Review members, year after year, found the dearth of minorities and women among their ranks a source of embarrassment because they viewed their selection procedures as objective and meritocratic. Under the leadership of Stuart Singer, outgoing Review president, the Review has tried to change its image in and around the Law School as an elitist group of white males.
Because Review membership is often a key to academic and professional positions, opening it to greater numbers of minorities and women can also help alleviate the embarrassing paucity of women and minorities on law school faculties, or at least, make administrators less able to excuse it by citing a short supply of qualified applicants.
The Review was wise to scrap the plan it originally adopted three weeks ago and replace it with an affirmative action policy that avoids rigid quotas or targets but still aims to increase minority and women representation. The original mechanical procedure would have been an ineffective means to achieve more diversity. Underlying any affirmative action policy is a belief that a person who has been underprivileged--economically, socially or educationally--in the past will achieve a level of academic performance beneath his or her potential. But if past deprivation is the explanation for the fact that over the past two years only one minority had the grades to qualify for the Review, then simply picking the highest-ranking minority to join the Review would help the most privileged minorities. Some of the minorities attending the Law School come from affluent families and benefit, in fact, from very privileged educations.
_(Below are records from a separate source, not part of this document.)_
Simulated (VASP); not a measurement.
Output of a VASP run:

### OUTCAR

After two weeks of impassioned debate and a four-hour-long meeting last Wednesday, the Review saw fit to adopt a better affirmative action policy based on two principles: first, that more diversity is desirable; and second, that membership selection should continue to be made on the basis of merit rather than on race or gender. The new plan incorporates both principles and avoids leaving the Review open to charges of reverse discrimination. It also broadens the definitions of merit to facilitate selecting a more diverse membership and vitiates the claim that minorities selected because of the affirmative action policy would be stigmatized.
The Law Review's new affirmative action policy is reasonable enough to show that affirmative action can work without compromising the principle of meritocracy and effective enough to insure more minorities and women greater access to Review membership.